If this is not the correct forum for this, please point me in the right direction.

Thanks in advance, I am so glad I found this discussion board!
Dan

 

[sunshine_eggo]

LInk #1 in my signature.

Design the final system and see how you can piecemeal it.

1. 1.25X the wire rating.
2. Select wire based on 1) ampacity rating and 2) voltage drop
3. 40A * 13.8V (typical LFP charge current) = 552W. With 4 panels in parallel, Voc should be fine. If you place them 4S or add more panels in series, you may exceed the MPPT voltage rating. Additional panels will need more MPPT or a higher current MPPT. 40A is the OUTPUT, not the input.
4. 18awg PV wire. 4P panels are going to yield about 20A - way above rated for 18awg. 40A out from the inverter is even worse. 6awg inverter wire from battery to bus bars. Your future 4000W inverter, which is absurdly high for 12V, can pull 367A at 12.8V. This should encourage the insulation of your 6awg wire to catch fire.
5. Not an expert.
6. Yes.
6b. a charger capable of charging to 14.0-14.4V and floating at 13.5V.

 

[DanielWNC]

Rev 2

I appreciate the previous response, but I don't have the familiarity and experience to readily apply the formulas and calculations, because I've never done them before. I came up with the values I have by doing *exactly* that, and applying those formulas, but there is very confusing and conflicting information out there. I think an experienced and familier person may be underestimating how difficult and confusing it can be for a first time try starting from zero understanding.
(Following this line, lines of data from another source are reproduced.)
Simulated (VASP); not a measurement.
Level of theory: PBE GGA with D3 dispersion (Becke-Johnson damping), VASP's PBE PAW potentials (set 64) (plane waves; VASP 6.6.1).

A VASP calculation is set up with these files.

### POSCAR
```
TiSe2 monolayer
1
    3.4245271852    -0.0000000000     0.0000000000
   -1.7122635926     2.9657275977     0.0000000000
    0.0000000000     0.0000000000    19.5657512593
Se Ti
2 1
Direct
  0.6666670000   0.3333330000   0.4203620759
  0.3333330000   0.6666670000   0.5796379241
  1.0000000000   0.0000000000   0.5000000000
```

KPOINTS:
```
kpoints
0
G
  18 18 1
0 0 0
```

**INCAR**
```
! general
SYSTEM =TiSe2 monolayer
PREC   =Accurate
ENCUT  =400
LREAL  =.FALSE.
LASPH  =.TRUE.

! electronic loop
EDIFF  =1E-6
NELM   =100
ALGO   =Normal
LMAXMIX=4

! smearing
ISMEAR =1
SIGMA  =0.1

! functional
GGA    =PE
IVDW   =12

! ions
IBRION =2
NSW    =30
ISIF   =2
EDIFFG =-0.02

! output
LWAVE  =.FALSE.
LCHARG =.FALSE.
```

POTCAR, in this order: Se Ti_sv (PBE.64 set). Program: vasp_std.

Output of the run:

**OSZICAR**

So now I've spent 4 days on this and my new chart is the absolute best I can do, based on all the formulas and information I can find, calculators, charts, articles, the response above, 2 pots of coffee, and 4x222mg Naproxen Sodium.

I just need the correct values, if anyone can help, I really appreciate it. With the correct values in place, I can reverse engineer it, and see where I am doing calculations etc incorrectly. From there I can probably make changes as necessary on my own, but without it, theres no way for me to figure out what I'm doing wrong.

Again please keep in mind this is my first time out, starting out with zero knowledge or experience here.

 

[sunshine_eggo]

Overall the diagram is improved.

Amps = power/voltage / 85% (efficiency)

500W/12V/.85 = 49A - your wire must support this. Your fuse/breaker should be 1.25X this.
2000W/12V/.85 = 196A - your wire must support this. Your fuse/breaker should be 1.25X this.

Standard 8awg and 2awg, respectively, won't handle those currents. If you've selected a wire that supports those currents, that's fine.

Additionally, the 2awg wire between shunt and bus must support both inverters, so it should be rated for 245A

The 8awg to the 40A MPPT is adequate. 40A * 1.25A = 50A breaker.

The other consideration is if the voltage drop is acceptable per the linked calculator.

Lastly, since you have 4 panels in parallel (4P), each panel must be fused or have a breaker. The easiest method is to simply install a MC4 inline fuse. Additionally, MC4 connectors are typically only rated for 30A. 4P will be fine, but 6P may be too much. Verify with the panel Isc rating. You can mitigate high current by configuring both series and parallel, e.g., 2S2P for the initial 4 panel configuration would require no fusing. Adding two additional panels to form 2S3P would require a fuse on each string of 2S panels; however, a 3S2P configuration would not require fusing. 2S3P or 3S2P will not exceed MC4 30A rating.

 

[DanielWNC]

Overall the diagram is improved.

Amps = power/voltage / 85% (efficiency)

500W/12V/.85 = 49A - your wire must support this. Your fuse/breaker should be 1.25X this.
2000W/12V/.85 = 196A - your wire must support this. Your fuse/breaker should be 1.25X this.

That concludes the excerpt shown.